0
votes

I'm building a simple scatter plot (Life expectancy x GDP per capita) that reads data from a xls file. Here's the code:

import pandas as pd
import matplotlib.pyplot as plt
import matplotlib.cm as cm

#ler a terceira sheet da planilha
data = pd.read_excel('sample.xls', sheet_name=0)
data.head()

plt.scatter(x = data['LifeExpec'],
        y = data['GDPperCapita'],
        s = data['PopX1000'],
        c = data['PopX1000'],
        cmap=cm.viridis,
        edgecolors = 'none',
        alpha = 0.7)

for state in range(len(data['State'])):
    plt.text(x = data['LifeExpec'][state],
         y = data['GDPperCapita'][state],
         s = data['State'][state],
         fontsize = 14)

plt.colorbar()
plt.show()

The xls file: enter image description here

The plot: enter image description here

Now I want to add some data to this xls file from other years, and animate the bubbles so they move and change sizes according the GDP and population numbers of each year. In a silly attempt to do so, I've changed the code to this:

import pandas as pd
import matplotlib.pyplot as plt
import matplotlib.cm as cm
import mplcursors
from matplotlib.animation import FuncAnimation

data = pd.read_excel('sample.xls', sheet_name=0)
data.head()
uniqueYears = data['Year'].unique()

fig, ax = plt.subplots()

def animate(i):
    for i in uniqueYears:
        ax.scatter(x = data['lifeExpec'],
            y = data['GDPperCapita'],
            s = data['PopX1000']/4,
            c = data['Region'].astype('category').cat.codes,
            cmap=cm.viridis,
            edgecolors = 'none',
            alpha = 0.7)

anim = FuncAnimation(fig, animate)

for state in range(len(data['State'])):
    plt.text(x = data['lifeExpec'][state],
             y = data['GDPperCapita'][state],
             s = data['State'][state],
             fontsize = 10,
             ha = 'center',
             va = 'center')

mplcursors.cursor(hover=True)
plt.draw()
plt.show()

I thought that maybe the way to do this would be to use the animate function to build the chart multiple times, one iteration per year. But I couldn't figure out how to "filter" the rows regarding to that specific year.

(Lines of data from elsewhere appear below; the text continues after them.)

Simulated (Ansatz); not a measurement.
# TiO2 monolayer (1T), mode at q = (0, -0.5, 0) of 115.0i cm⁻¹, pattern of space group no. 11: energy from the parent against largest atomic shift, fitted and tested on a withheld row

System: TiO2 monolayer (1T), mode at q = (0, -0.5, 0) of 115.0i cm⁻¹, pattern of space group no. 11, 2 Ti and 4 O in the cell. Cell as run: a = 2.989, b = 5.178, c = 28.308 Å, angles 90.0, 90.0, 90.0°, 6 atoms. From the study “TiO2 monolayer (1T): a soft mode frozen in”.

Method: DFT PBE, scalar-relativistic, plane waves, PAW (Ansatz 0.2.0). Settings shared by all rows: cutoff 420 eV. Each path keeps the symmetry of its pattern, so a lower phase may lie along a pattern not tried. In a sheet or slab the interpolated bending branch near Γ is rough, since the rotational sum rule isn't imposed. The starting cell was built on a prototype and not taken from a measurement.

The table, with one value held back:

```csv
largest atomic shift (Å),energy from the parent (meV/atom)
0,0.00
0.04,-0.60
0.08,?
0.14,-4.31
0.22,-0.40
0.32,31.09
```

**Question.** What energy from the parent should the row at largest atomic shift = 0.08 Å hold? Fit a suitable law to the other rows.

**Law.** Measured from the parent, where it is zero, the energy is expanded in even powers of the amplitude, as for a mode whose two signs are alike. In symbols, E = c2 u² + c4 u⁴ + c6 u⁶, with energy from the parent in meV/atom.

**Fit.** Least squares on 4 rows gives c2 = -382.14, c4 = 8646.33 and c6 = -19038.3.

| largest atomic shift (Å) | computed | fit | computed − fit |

Am I too off? Is it even possible to achieve using matplotlib?

2
This is sure doable. Maybe the missing piece of information is that you may filter dataframes by a column, e.g. df[df["year"] == 2000]? And of course inside the animate function you would need to use one specific year per frame, thisyear=uniqueYears[i]. - ImportanceOfBeingErnest
@ImportanceOfBeingErnest do you mean adding def animate(i): for i in uniqueYears: if (data[data['Ano'] == uniqueYears[i]]): ax.scatter(...) to the function? - Geralt
There shouldn't be any for-loop. I mean I could of course provide a solution if there was a minimal reproducible example, i.e. a piece of code that contains some sample data and can be copied&pasted from the question. - ImportanceOfBeingErnest

2 Answers

1
votes

You can filter your rows with a simple if statement. make a list with the years you want to plot i.e. list=[2000,2001,2002]. then iterate over the list

for i in range (0,2):
   if x=list[i]:
      #do whatever you want

Where x is the data from your F column that contains the years.

You can also just save the figures according to the year name

plt.savefig("{}.png".format(i))

and then just use this command to create the animation:

ffmpeg -framerate 25 -i %d.png -c:v libx264 -profile:v high -crf 20 -pix_fmt yuv420p output.mp4

you can then remove the saved plots with rm *.png

You will need to import os in your script or do it manually through the command line after your script has created your plots. I think this is a much easier way to address the problem.

Cheers

1
votes

Using what Stylianos Nikas and ImportanceOfBeingErnest said as a starting point I made a list with the unique years in the dataframe and used its length as a parameter in FuncAnimation, like this:

def animate(frames):           
    ax.clear()    
    data = df[df['Ano'] == uniqueYears[frames]]
    ax.scatter(y = data['lifeExpec'],
    x = data['GPDperCapita'],
    s = data['PopX1000']/40000,
    c = data['Region'].astype('category').cat.codes,
    cmap = cm.viridis,
    edgecolors = 'none',
    alpha = 0.5)

anim = FuncAnimation(fig, animate, frames = len(uniqueYears),interval = 200, repeat = False)

To avoid the overlap of frames I simply added ax.clear() to the beginning of the animate function.